Keywords, Keywords, Keywords
The first endpoint from AlchemyAPI we used was Keyword Extraction. Depending on the length of the post, it’ll give you up to 50 top keywords with individual sentiment and relevancy scores. Overall? Pretty positive phrasing. Well, done people. Positive keywords are used almost 5:1 against negative keywords.
Nice to have a basic understanding of the distribution but we can (and should) always get a little more granular. Using some basic GROUP BY commands to consolidate the most commonly used keywords by company and then a quick `plyr.arrange` in R to rank order them by frequency, we get the following:
The above is the top 10 keywords used by one company. Generally, there aren’t any HUGE surprises here but it is interesting to see what they’re mentioning and how often. The real value of this will come into play as we track this list over time and begin to understand how it changes. What new technologies are suddenly getting mentioned? What product features are suddenly being highlighted as very important?
Sentiment and Readability
Beyond keyword inspection, we needed a more holistic view of the posts themselves. How positive/negative were the posts overall? How easy were they to read? How did this change across companies? Glad you asked.
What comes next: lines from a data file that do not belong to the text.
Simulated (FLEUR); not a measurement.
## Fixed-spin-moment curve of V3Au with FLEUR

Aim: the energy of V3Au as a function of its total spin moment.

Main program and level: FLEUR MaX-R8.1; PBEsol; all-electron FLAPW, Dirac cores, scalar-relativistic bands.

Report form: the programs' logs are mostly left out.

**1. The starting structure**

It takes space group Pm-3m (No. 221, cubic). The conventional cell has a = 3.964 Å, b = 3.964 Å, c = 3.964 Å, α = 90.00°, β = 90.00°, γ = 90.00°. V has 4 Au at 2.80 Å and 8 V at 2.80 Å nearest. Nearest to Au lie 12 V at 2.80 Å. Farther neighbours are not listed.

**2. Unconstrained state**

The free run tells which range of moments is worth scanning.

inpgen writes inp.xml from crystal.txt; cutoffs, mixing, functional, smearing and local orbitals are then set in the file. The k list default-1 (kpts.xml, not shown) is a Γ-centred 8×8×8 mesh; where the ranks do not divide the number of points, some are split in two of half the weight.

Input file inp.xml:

It may surprise you but there are actually some posts (<100) with an overall negative tone. The majority, however, fall on the positive side with a mostly normal distribution centered around 0.4–0.5.
Breaking it down by company doesn’t really tell us anything further. Some skew to the more positive side than others but there is generally still a normal distribution around 0.4–0.5 and few negative posts.
In the boxplots below, we can confirm that for most companies, the negative posts that exist are statistical outliers. For others…well, maybe focus on being a bit more positive.
How about Readability?
Now, we didn’t exclusively use Bluemix to perform this analysis. We also wanted to examine the readability of each post and, for that, all I needed was a Python package that implemented the ’Flesch Reading-Ease’ index. You can read more about it at the link I’ve provided. Essentially, as the average words per sentence and syllables per word increases, the lower the score becomes. The highest possible score is 120 (using a two-word sentence each with one syllable) with no theoretical lowest score (as some sentences can go on and on and on and on and you get the idea.) Any score lower than 50 is considered to be at or above college-level. Here’s the quick wiki-reference that we used:
So across all posts, how difficult are these posts to read?
The Social Vortex
Tying this all back into total shares (the end goal of all this analysis), we needed to dive into how factors like readability and sentiment of a post contribute to the total shares it received. And because I was using Plot.ly’s API to create charts, I was able to take the visual component of analysis up a notch to help figure this out.
A Quick Word on Principles of Perception
Data visualization isn’t just a “nice-to-have”; it’s a measurably faster medium to convey system complexity*. I promise I’m not making this up. In the early 20th Century, the Gestalt School of Psychology established seven “Principles of Perception” (aka the Laws of Grouping) that encompass the cognitive interpretation of visual stimuli. They found that using these seven patterns could actually increase the speed at which subjects made connections and conclusions.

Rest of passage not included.